Through the STEP-UP partnership, students have training experiences with USGS to gain valuable job skills to support their goals of seeking employment and living independently.

Photo of two STEP-UP students with OSQI Director Craig Robinson
Two STEP-UP students (Naoki and Joseph) with OSQI Director Craig Robinson at STEP-UP Appreciation Celebration at Moffett in May 2019

Under the Individuals with Disabilities Education Improvement Act (IDEA) of 2004, school districts (and other educational institutions) provide school-to-work transition programs to students with disabilities. In such programs, teachers and parents work with their students to create Individual Education Programs (IEPs), tailored to the students’ goals. Many students have elected to include vocational training as part of their IEPs, and they earn school credit for those work-setting experiences.
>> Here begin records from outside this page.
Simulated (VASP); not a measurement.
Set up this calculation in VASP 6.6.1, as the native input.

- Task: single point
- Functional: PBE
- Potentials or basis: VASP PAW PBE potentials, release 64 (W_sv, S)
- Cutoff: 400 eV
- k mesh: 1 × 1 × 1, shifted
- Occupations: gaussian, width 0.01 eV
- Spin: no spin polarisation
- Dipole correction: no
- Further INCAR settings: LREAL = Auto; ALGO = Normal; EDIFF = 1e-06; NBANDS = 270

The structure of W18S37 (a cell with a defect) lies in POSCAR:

To meet the students’ goals, the school districts partner with local public- and private-sector organizations to identify training opportunities where students can gain both “hard” job skills and “soft” interpersonal skills needed to navigate in a professional environment. The USGS is one of those partner organizations.

Depending on the school district’s program, STEP-UP students may participate on projects for up to 4 hours a day and up to 5 days a week. While USGS supervisors direct the projects, onsite teachers or job coaches closely support the students’ daily activities. Although students are located at a limited number of sites, they may work on projects for science centers across the nation when data can be sent to them or accessed remotely.